The NSW Government will introduce harsher penalties for concealing child abuse thanks to a Maitland-born push to up the maximum jail term.
The proposed changes, set to be the toughest in the country, will see the maximum penalty for concealing child abuse increased from two to five years, or seven years if the person received a benefit for concealing.
It comes after Maitland pastor Bob Cotton launched a petition pushing for the reform, which amassed 13,000 signatures, as covered by The Mercury over the past few months.
Pastor Cotton said he believed the proposed law change was “one of the most significant pieces of legislation” to come out of the Royal Commission into Institutional Responses to Child Sex Abuse.
“I’m very grateful the government has done this,” he said. “They’ve listened to the people.”
Pastor Cotton has been pushing for the change for more than two years. Fairfax Media reported back in October 2016 that he had joined forces with survivors Peter Gogarty and Paul Gray to push for the law reform.
Pastor Cotton joined Mr Gogarty and Mr Gray in Sydney with Attorney General Mark Speakman to announce the proposed new laws on Monday.
He said he “always thought” the changes would come, but did not expect as much resistance as he initially received.
The government introduced some reforms to child abuse laws back in June, but kept the maximum penalty for concealing at two years.

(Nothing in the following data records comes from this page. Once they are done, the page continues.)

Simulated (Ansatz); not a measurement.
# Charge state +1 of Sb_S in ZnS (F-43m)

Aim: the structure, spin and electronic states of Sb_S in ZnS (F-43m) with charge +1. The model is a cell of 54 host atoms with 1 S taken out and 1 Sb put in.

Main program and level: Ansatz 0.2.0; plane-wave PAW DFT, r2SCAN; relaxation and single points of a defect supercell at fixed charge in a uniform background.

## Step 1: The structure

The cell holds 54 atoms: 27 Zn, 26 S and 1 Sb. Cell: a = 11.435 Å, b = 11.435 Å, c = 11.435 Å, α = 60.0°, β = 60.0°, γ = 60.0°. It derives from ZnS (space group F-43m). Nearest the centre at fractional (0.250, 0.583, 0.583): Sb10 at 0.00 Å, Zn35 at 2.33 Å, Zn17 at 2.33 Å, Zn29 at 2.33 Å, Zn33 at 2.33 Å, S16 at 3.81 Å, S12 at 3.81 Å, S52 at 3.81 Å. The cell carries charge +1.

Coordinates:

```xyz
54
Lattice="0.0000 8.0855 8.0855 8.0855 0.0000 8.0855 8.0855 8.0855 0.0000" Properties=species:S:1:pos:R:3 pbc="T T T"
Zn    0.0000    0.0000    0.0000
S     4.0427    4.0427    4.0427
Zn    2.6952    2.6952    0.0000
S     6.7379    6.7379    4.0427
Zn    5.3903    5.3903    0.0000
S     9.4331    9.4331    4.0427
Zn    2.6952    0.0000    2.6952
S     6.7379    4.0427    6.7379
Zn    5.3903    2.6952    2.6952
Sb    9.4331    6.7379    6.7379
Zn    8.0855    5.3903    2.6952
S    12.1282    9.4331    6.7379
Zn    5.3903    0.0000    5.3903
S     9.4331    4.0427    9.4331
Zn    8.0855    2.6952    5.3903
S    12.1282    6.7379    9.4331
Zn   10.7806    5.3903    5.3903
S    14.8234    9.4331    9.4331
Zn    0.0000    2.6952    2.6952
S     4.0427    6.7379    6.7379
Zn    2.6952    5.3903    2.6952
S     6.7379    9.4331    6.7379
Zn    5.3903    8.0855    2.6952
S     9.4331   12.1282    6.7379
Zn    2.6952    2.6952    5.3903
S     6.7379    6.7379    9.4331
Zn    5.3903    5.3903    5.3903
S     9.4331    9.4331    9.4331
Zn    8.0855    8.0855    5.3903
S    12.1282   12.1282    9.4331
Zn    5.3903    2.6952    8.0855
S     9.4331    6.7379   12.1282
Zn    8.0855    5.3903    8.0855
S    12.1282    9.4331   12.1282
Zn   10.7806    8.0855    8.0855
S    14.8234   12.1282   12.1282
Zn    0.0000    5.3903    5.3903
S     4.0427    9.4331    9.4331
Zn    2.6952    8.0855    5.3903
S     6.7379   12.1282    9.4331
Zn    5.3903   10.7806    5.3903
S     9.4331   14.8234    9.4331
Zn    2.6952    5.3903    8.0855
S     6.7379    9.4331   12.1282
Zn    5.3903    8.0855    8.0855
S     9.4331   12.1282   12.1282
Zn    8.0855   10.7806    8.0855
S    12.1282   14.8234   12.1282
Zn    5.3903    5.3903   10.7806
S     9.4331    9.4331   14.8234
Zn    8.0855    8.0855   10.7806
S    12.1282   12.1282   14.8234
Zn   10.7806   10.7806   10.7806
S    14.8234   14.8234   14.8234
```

“I was really disappointed on June 20,” he said. “Those laws hadn’t worked in the past.”
Mr Speakman said upon reflection, he realised the June 20 changes did not reflect community expectation.
“It doesn’t reflect the reality that often those who conceal the abuse are just as culpable as those who engage in the abuse in the first place,” Mr Speakman said.
Pastor Cotton said he believed amending the laws would change the future.
“It’s not going to be worth people’s while to protect pedophiles,” he said.
Mr Speakman agreed that law change would have an impact.
“Child abuse can lead to a lifetime of trauma for victims and should be reported to police immediately,” Mr Speakman said.
“Increasing penalties for concealment will deter people from protecting pedophiles or turning a blind eye to their crimes.
“These reforms will enable courts to impose longer sentences on people who protect pedophiles and other heinous child abusers.”
The law changes will not be retrospective, meaning any people who have concealed abuse up until the laws are finalised will face the current maximum penalty.
NSW and Victoria are the only states in Australia with a concealment offence specifically related to child abuse (NSW) or child sexual abuse (Victoria). In Victoria, the maximum penalty is three years’ imprisonment.